Hi!
I'm trying to make a regular expression to get out a certain word from a URIPATH that is not actually in the parh itself. So far I've actually managed to do that although when I put it into my logstash configuration it doesn't like the syntax so it "gracefully" stops ELK from starting up. I know that my pattern is correct because I've tried it with a grok debugger.
Typical event message:10.67.6.51 - - [21/Jun/2015:21:14:21 +0000] "GET /nexus/content/repositories/jts-development/com/jeppesen/jcms/maven-metadata.xml.sha1 HTTP/1.1" 200 40
My expression: "(?[^/]+) /nexus/content/repositories/"
What shows up in the grok debugger: "GET"
How my logstash configuration looks: (it's the last pattern in the grok filter)
grok {
type => "nexus-log"
break_on_match => false
match => [
"message", "\b\w+\b\s/nexus/content/repositories/(?<repositories>[^/]+)",
"message", "(?<mytimestamp>%{MONTHDAY}/%{MONTH}/%{YEAR}:%{HOUR}:%{MINUTE}:%{SECOND} %{ISO8601_TIMEZONE})",
"message", " "(?<requesttype>[^/]+) /nexus/content/repositories/"
]
}
Thank you, I'm gonna try to use the WORD pattern. If that doesn't work, where should I insert the backslash?
Use the backslash to escape double quotes that occur within the regular expressions. Or, you could make the regular expression single-quoted (i.e. it's delimited by single quotes rather than double quotes).
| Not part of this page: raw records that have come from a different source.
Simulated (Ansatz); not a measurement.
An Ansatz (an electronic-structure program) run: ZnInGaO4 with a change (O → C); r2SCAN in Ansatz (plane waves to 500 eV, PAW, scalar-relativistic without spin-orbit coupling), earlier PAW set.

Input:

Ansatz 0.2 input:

Thanks for the help. The predefined pattern worked just fine. Although I have a new problem that has risen. When the pattern doesn't succeed in matching anything on certain events which is correct because it shouldn't it still shows some kind of result but it becoems a "-". Is there anyway to get rid of that? I'm guessing it's some kind of grokparsefailure?
Picture below.
What do those messages look like in full and what's your filter configuration?
The message in full looks like this
My filter configuration looks like this
filter {
grok {
type => "nexus-log"
break_on_match => false
match => [
"message", "\b\w+\b\s/nexus/content/repositories/(?<repositories>[^/]+)",
"message", "(?<mytimestamp>%{MONTHDAY}/%{MONTH}/%{YEAR}:%{HOUR}:%{MINUTE}:%{SECOND} %{ISO8601_TIMEZONE})",
"message", "(%{WORD:requesttype}) /nexus/content/repositories/"
]
}
date{
match => ["mytimestamp", "dd/MMM/YYYY:HH:mm:ss Z" ]
remove_field => ["mytimestamp"]
}
}
Note that this is nothing that really needs an urgent fix although it would look nicer.
I'm not sure exactly how break_on_match
affects the addition of the _grokparsefailure
tag, but if the tag is added unless all expressions match then that's clearly the reason since /nexus doesn't match /nexus/content/repositories.
I understand. Well I need to have the break_on_match function so I guess I'll just have to live with it.
No, you don't need break_on_match
. You could easily merge all three expressions into a single expression. Or, as mentioned previously, use a generic pattern to do the bulk of the parsing instead of reinventing the wheel.
I can see how I might be able to use a generic pattern on the the pattern "repositories" that I have created but I don't really see it happening on the "mytimestamp" part. I'm not entirely sure how to merged them into a single expression either. Wouldn't that look pretty strange?
No, why would it be strange? But yes, becuase you're extracting the repositories
field from the URI you can't use the predefined grok patterns out of the box but you could certainly use them as a starting point. You're attempting to parse a single line so it makes perfect sense to use a single expression for the parsing.